Probably the biggest sign of who is a hack as a writer is the person who writes seasonally relevant editorials. For example, some whiny or sappy bullshit on valentines day, some thanksgiving editorial or anecdote at thanksgiving, and what not, and so on. That is without a doubt the absolute bottom rung of writing. So when you flip through your magazines or newspapers and see these un-hilarious editorials, remember just how fucking lazy a writer has to be to not even bother coming up with anything better to write about then to puke out some shallow and generic observations.
So without further ado:
You may have noticed the xmas season is approaching fully swinging. Now as a grown man I need to say it is kind of hard not to acknowledge how ridiculous the whole thing is. Hey everybody, lets put a tree in our house! I hope I don't ruin the surprise for anyone, but santa claus isn't actually real. But I suppose that's not the only thing that xmas is about. I guess some people associate christmas with religion and the whole bible story about the birth of Rudolph in Santa's manger is a central aspect of their beliefs. Not that I have a problem with those of us who prefer to put the religious aspect front and center in everything. For them xmas has a whole other meaning than just the tree and presents. But not for me.
I actually feel dumb admitting it but I get something out of christmas anyway. I guess I'm sentimental but I appreciate being with my family and giving them shit and also getting presents myself, especially since my family is pretty rich. Also my family are nice people who I probably would like even if they weren't rich.

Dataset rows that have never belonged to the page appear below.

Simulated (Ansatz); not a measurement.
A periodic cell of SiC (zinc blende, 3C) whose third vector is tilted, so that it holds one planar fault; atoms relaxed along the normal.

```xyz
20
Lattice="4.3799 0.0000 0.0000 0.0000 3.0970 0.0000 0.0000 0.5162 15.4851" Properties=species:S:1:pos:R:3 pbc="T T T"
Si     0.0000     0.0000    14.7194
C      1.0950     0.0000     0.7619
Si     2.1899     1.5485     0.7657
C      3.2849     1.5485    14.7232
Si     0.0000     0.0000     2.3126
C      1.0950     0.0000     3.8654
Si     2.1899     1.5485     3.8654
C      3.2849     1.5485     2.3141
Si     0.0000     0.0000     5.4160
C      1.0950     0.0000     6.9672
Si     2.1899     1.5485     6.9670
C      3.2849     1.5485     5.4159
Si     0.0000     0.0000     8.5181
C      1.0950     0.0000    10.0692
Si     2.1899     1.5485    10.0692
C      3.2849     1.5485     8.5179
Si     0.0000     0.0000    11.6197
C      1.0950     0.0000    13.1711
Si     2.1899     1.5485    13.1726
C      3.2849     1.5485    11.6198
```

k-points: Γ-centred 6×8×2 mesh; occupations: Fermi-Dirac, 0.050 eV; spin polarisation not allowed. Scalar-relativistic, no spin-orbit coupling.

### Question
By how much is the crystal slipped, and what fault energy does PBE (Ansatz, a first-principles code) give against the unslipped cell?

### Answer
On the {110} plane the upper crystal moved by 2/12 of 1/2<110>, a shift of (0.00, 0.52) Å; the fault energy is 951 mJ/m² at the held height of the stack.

The sort of warm feelings I associate with xmas have somehow persisted in me all the way into my adulthood, which is corny and lame but I don't give a fuck so fuck you. However, some people get worked up over this whole thing and take their excitement with them pretty much everywhere. To work for instance. Last week I was sitting at my workstation listening to a little daft punk or something when a bunch of the office ladies started putting up xmas decorations. There was some discussion of whether putting up decorations counted as a part of work time or if it would come out of your break time. It was decided that it qualified as work time, at which point I immediately stopped working and sat in my chair watching the ladies decorate.
I think this illustrates a difference between men and women which is not meaningful but is amusing. If my office was mainly men the probability of decorations going up would be roughly equal to the probability of meeting a socially well adjusted person at a gun store. In my experience it seems unlikely that a room full of men would put a lot of work into decorating their office. But with women its like a fuckin santa-motherfucking-H.-claus wonderland in there! Its pretty awesome.
We used to have this decoration that was a big smiling plastic santa face. The thing about is that it is around scale size of a normal human head. In part due to its size and plasticness this santa face is incredibly like a santa mask, except with no eyeholes. So last year I taped it to my face and wandered around the office bumping into desks. Since this was obviously insanely hilaritous I wanted to repeat the show for my boss and our department head this year but I couldn't find the santa face.
So I spent half an hour going through the boxes of unused decorations looking for it, and what I found instead was a paper doll chain of santa clauses. And the santa depicted on the doll chain was like the old European santa. You see the North American version of santa, which is the correct one, was designed I believe by Coca Cola in the 1600's. It is the image of santa that we in north america pray to for our presents, fat, jolly, red coat and pants with fluffly white trimmings. But there is also like this European image of santa which looks more like a red coated Archbishop or something, and he wasn't even fat.
I always had the feeling like the European santa would have lame gifts, like he would bring you wooden shoes, or a goose, or a day off work at the steam factory. No toys, just an incremental relief from the drudgery of your existence.
So I prefer the Coke santa. Ho-Ho-Ho, spend-more-money!
One of my all time favorite xmas phenomenons is the release of the factory produced xmas album by the factory produced lip syncing stars, whichever of those who are taking their turn on the xmas album cash grab this year. One year it was Britney, Xstina, NSync and whoever, next year its the Jessica Simpson, JT, Maroon 5 or whichever other pop music franchise sucks, I have kind of lost track to be honest. The only xmas album I plan to buy will be Ron Artest's.
Anyway, you can tell which pop star is cashing in on this because these album usually hit the shelves of gas stations, Walmart's and 7-11's around mid september where they sit like sleeping musical streptococcus until around december 21st. I for one am impressed with the xmas spirit of these "artists", should xmas spirit be defined as get whatever you can get while the getting's good.
In conclusion you may have noticed I have no actual point to make about anything, but that's the spirit of xmas! Actually it isn't but I am too lazy to bother trying to make a point. So see you later.